Fuck off with the censorship.
me_irl
All posts need to have the same title: me_irl it is allowed to use an emoji instead of the underscore _
All it does is silence victims and ignores the reality and struggles people deal with. The same goes for saying things like "grape" and such. It infuriates me.
Blame tiktok
Whereas everyone else had a solid plan that they're totally on course towards completing.
I do!
Fuck this I'm going to surround myself with people who give my life meaning, annoy the government, dance, and do drugs sparingly.
Go at em boy
Whoever made this image is a child. What the actual fuck is with this dumbass censor?
They expect companies will try to censor discussion of the topic and they are right
I was never suicidal, but I definitely thought I'd be dead by now. Probably would be if I never had my son. I was simply self destructive.
Real talk. It's Thursday - week's almost over. Just the rest of my life to go...
You mean there's another fucking week after this one?!?
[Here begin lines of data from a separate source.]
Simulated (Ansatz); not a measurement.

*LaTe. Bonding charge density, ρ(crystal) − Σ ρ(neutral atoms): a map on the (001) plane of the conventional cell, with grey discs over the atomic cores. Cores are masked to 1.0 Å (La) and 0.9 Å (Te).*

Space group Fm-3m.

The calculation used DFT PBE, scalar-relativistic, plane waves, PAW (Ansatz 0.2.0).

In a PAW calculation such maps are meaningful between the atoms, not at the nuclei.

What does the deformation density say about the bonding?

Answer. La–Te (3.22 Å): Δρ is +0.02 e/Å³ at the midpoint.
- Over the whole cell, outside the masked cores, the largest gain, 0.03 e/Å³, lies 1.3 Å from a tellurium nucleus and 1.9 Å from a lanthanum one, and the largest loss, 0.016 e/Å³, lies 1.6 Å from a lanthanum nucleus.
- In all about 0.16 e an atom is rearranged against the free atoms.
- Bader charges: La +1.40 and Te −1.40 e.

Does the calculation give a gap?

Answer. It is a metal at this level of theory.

I was suicidal, hoping to have a heart attack at 25 to get it over with. Never happened, I'm just not sure what to do anymore because my dreams are still dead and buried. I just try to live comfortably and even that's being taken away from me.
I wasn't suicidal, I've just always struggled with actually imagining future as something real and thus never had any plans for the future, back then i couldn't even properly comprehend how people can have future plans and if anyone asked. I just made up random shit as it seemed that's how people do it.
So dying of a drug OD after a weeklong trip was a kinda nice alternative to the rather unrealistic(in hindsight) scenario that my parents constantly reminded or planned for me of becoming a public fleshlight in a prison.
Later it turned out that the drug lectures were kinda wrong and no one just hands you drugs for free.
Oh poor soul. The war on drugs was incredible harsh
Since leaving school - Is this all I have to do now to meet my basic survival needs? Life is so easy now that I don't need to worry about constant violence and harassment!
A single day sat in an office, not even being abused by anyone, is enough to buy more than my weight in potatoes. Fuck me this is an awesome deal!
Aw, I wanna hug and confort you
I felt the same
Remove the word suicidal and the idea still works
Glad you're still here! Now, if you'd like to do something useful; make right wing nazi fascists suffer every day until THEY go away. However you are able or see fit.
That works for growing up in a doomsday cult, too.
I wasn’t suicidal, but I was so certain that I’d have things figured out by now that I didn’t make any plans either.
Not a bad thing.
yeah no that's the intended experience
sorry
No plan survives contact with the enemy. Not that you should never make plans, but imo it's more important to be adaptable and resilient because there is no perfect plan you can make.